Brian Gongol Show on WHO Radio - June 15, 2014
Podcast: Updated weekly in the wee hours of Sunday night/Monday morning. Subscribe on Stitcher, Spreaker, Apple Podcasts, Google Podcasts, or iHeartRadio
Please note: These show notes may be in various stages of completion -- ranging from brainstormed notes through to well-polished monologues. Please excuse anything that may seem rough around the edges, as it may only be a first draft of a thought and not be fully representative of what was said on the air.
Russian bombers skirt America's coasts off Alaska and California
It's time to re-inject a little of the old Reagan-style twitchy eye into our foreign policy stance. An America that telegraphs all of its plans well ahead of time, boxes itself into a corner at every diplomatic turn, and never threatens to reach for its (metaphorical) six-shooter once in a while is no use on the global stage. From a diplomatic standpoint, the worst thing a country can become is too predictable. For the good of the good nations of the world, we have to look just a little trigger-happy once in a while so that the world's bad guys think twice about getting too bold. The world is not completely full of rational actors, and some of the most irrational occasionally become heads of state. These are not people who respond to long lectures about "red lines", and in implicitly giving them latitude to do whatever they want by standing by wagging fingers and backtracking on threats, we harm the rest of the world that (reluctantly or not) acknowledges our unique role as a benevolent superpower.
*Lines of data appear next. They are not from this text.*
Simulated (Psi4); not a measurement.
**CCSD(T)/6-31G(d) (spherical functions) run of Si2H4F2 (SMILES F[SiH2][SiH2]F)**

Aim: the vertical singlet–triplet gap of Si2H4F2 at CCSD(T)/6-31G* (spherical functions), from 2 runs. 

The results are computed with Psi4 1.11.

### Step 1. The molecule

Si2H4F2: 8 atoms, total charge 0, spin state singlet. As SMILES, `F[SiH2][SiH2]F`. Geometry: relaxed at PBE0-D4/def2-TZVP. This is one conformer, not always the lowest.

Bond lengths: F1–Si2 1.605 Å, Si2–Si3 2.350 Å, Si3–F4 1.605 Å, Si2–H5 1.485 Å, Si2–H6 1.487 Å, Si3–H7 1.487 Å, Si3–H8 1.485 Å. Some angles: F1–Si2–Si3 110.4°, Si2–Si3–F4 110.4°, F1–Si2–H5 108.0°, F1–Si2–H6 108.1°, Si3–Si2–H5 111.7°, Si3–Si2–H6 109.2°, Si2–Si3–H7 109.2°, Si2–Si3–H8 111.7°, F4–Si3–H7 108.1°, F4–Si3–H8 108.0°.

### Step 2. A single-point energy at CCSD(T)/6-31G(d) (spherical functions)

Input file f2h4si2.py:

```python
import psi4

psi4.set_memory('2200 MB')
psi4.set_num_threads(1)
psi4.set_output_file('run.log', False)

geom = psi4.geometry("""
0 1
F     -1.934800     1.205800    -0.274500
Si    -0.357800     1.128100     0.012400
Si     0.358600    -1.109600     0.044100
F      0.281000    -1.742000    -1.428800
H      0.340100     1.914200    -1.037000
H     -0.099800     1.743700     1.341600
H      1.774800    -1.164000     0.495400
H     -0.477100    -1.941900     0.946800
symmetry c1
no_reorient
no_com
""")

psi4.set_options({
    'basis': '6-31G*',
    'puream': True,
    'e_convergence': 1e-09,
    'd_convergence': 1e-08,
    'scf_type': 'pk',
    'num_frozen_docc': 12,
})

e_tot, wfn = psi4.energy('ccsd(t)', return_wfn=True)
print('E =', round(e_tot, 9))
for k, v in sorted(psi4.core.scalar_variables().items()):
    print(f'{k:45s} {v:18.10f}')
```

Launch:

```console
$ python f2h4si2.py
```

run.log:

Trump plasters name in giant letters across Chicago tower
Two things: First, nobody should take Donald Trump seriously -- he's an exceptional self-promoter, and that's all he ever has been. He doesn't own as much real estate as the public perceives; he puts his name on things and gets other people to front the money, so of course he's going to go to extremes with self-promotion. Second, where are the adults in Chicago's administration? When Mayor Rahm Emanuel waits until long after the sign was approved by his own people to put up a stink about it, one has to wonder whether there's any credibility left in the local municipal management. He's running for re-election, even though the city is riddled with shootings and hundreds of millions of dollars in the hole.
Manufacturing jobs aren't for dummies anymore
There's a popular romantic notion that people should be able to earn incomes in the $80,000 or $90,000 a year range for mindlessly turning a wrench in a factory every day. The reality is that high-income jobs are absolutely available in manufacturing, but they require technical skills and knowledge. The manufacturing industry is growing frustrated by the gap between the skills they need and the ones many workers have, so now there's a $500,000 campaign underway to promote those skills (and their required training programs) in Iowa. Labor demand is strong, but we're probably creating all kinds of counter-incentives at the national level by doing even more to subsidize the cost of college for people who don't earn anything extra for their degrees. If your college degree (undergraduate or graduate) doesn't leave you with enough added income to pay back your student loans, that's not a burden for everyone else to bear. Nothing should stop anyone from studying the things they love, but it's a perverse incentive to make some people pay more in taxes because other people want to pursue uneconomical coursework. Go to the library. Take courses on a pay-as-you-go basis. Be an autodidact. But the Obama administration's latest effort to defer and reduce loan repayments for high-cost graduate school programs rewards going to school for the sake of going to school -- which is emphatically not necessarily the same thing as learning, particularly not learning anything productive for the rest of society. And the scorecard on whether it's useful for the rest of society is a pretty easy one -- if the market doesn't reward the extra education enough for the student to pay for the education, then it was (speaking strictly economically) waste. The problem comes when it's waste that someone else (who didn't get to enjoy the time on campus, or the other psychic benefits of the degree) is being forced to pay for. Not every bit of education has to be strictly practical, but there's also no shame in telling people they should learn something practical alongside what things they enjoy learning. We'd be a much better society if we equally welcomed plumbers who know about classical literature and accountants who know how a combustion engine works. The practical, the technical, the professional, and the liberal arts ought to live in some harmony.